Gauss and Legendre both mathematically formalised what goes on in a scattergram, where lots of dots quantify two variables - for example, the height and weight of children in a class; the output of widgets and the numbers employed in the factory; more relevant, the return on a stock and the return on a stock market. Scattergrams prompt the generic question: if x, then what's y? If 10,000 widgets a day are produced with 34 workers, then what would the output be with 38 employed? If London's All-Share index rose 2 per cent in a typical month (if only) and a portfolio of shares in Vodafone, GlaxoSmithKline and Diageo rose 1.6 per cent, how much would the portfolio change if the All-Share rose 4 per cent?
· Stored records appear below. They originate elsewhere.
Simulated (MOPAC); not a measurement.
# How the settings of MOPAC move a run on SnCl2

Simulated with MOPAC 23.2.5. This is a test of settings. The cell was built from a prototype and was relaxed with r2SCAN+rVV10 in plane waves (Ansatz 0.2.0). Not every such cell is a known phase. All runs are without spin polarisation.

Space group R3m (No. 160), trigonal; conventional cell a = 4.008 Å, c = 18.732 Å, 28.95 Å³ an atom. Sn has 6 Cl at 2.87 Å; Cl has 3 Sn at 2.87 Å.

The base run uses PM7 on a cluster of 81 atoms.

Intuitively, you get the answer - or, rather, make the prediction - by finding the line of 'best fit' between all the data points, then extend outwards to make an extrapolation. Gauss and Legendre formalised this in a 'least squares' regression line. Technically, that's the line on a scattergram that minimises the distance between itself and each of the points on which it is based. To get there, its formula uses the idea of 'variance', the value that shows how far each point in a set of data differs from the average of the set. The outcome is the hugely familiar formula to investors:

y = a + bx + e

Here, the 'a' and the 'b' are the same alpha and beta that we hear so much about in the investment world.

 

 

Portfolio foundations

From Gauss and Legendre, let’s fast forward to the early 1960s and California, where William Sharpe, an academic at the University of California Los Angeles, was working on a simplified version of a breakthrough way of constructing investment portfolios.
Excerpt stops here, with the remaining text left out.